Open caney1989 opened this issue 6 years ago • 2 comments

Hi! I have read your paper carefully and your excellent work has gave me a lot of help. However, i have some trouble for how to caculate the receptive field for the deconvolution layers. I caculated the receptive field for the networks by myself , but i can not find the right way to caculate the deconvolution layers. Could you show me some details for this caculation? Thanks very much!!

caney1989 avatar Mar 24 '18 16:03 caney1989

Thank you for the kind words. One can use eq. 7 of our paper to calculate the receptive field of any layer in the network:

rec_field_0 = 1
rec_field_next = rec_field_current + (2 ** (n_downsample - n_upsample)) * (filter_size)
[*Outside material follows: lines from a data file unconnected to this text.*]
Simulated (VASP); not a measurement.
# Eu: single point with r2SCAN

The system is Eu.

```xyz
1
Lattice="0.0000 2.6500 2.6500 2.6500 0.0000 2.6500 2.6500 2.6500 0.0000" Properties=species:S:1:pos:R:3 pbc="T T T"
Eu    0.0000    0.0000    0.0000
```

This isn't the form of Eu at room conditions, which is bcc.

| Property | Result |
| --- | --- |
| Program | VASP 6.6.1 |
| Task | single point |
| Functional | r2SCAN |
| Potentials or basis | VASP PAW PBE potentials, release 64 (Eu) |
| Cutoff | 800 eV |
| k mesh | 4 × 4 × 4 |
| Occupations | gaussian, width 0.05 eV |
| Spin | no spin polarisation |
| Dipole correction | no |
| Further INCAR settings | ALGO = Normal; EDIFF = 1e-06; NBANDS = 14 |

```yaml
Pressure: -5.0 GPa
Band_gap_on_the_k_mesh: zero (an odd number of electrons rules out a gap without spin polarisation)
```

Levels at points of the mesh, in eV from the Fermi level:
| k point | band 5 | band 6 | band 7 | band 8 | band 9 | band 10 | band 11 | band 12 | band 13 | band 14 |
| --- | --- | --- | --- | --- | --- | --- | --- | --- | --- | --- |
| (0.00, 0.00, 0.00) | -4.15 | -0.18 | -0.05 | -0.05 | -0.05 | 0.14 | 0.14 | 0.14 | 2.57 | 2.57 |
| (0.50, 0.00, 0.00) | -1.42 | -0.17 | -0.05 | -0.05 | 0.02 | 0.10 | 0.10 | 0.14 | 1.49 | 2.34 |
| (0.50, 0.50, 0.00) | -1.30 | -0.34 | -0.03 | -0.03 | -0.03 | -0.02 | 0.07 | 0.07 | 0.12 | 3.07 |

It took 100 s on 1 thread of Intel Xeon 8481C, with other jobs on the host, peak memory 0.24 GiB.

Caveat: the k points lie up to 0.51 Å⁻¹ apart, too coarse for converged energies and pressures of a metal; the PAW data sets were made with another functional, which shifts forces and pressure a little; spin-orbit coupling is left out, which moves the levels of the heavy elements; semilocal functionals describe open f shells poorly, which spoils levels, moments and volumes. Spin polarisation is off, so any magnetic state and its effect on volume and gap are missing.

n_downsample and n_upsample are the number of strided convolutions and deconvolutions used in the network up to that point. Essentially, the increase of the receptive field is just the usual increase one gets from using a convolution with a certain filter size, multiplied by a factor that depends on how much the image was up- or downsampled. For example, in Table 7, the receptive field size of layer 6 is 29. This increases to 45 in layer 7. This is because up to that point, we have used three subsampling operations, such that any 3x3x3 convolution increases the receptive field by 2^3 * 2 = 16. Between layer 7 and layer 9, the image gets upsampled using nn-interpolation. This means that the next 3x3x3 convolution will increase the total receptive field by 2^(3-1) * 2 = 8. After the next upsampling operation between layers 10 and 12, the increase will only be 2^(3-2) * 2 = 4, and so on.

bkayalibay avatar Mar 24 '18 18:03 bkayalibay

I have figured out this poing. Thank you for your detailed explanation!! Best wish to you !!!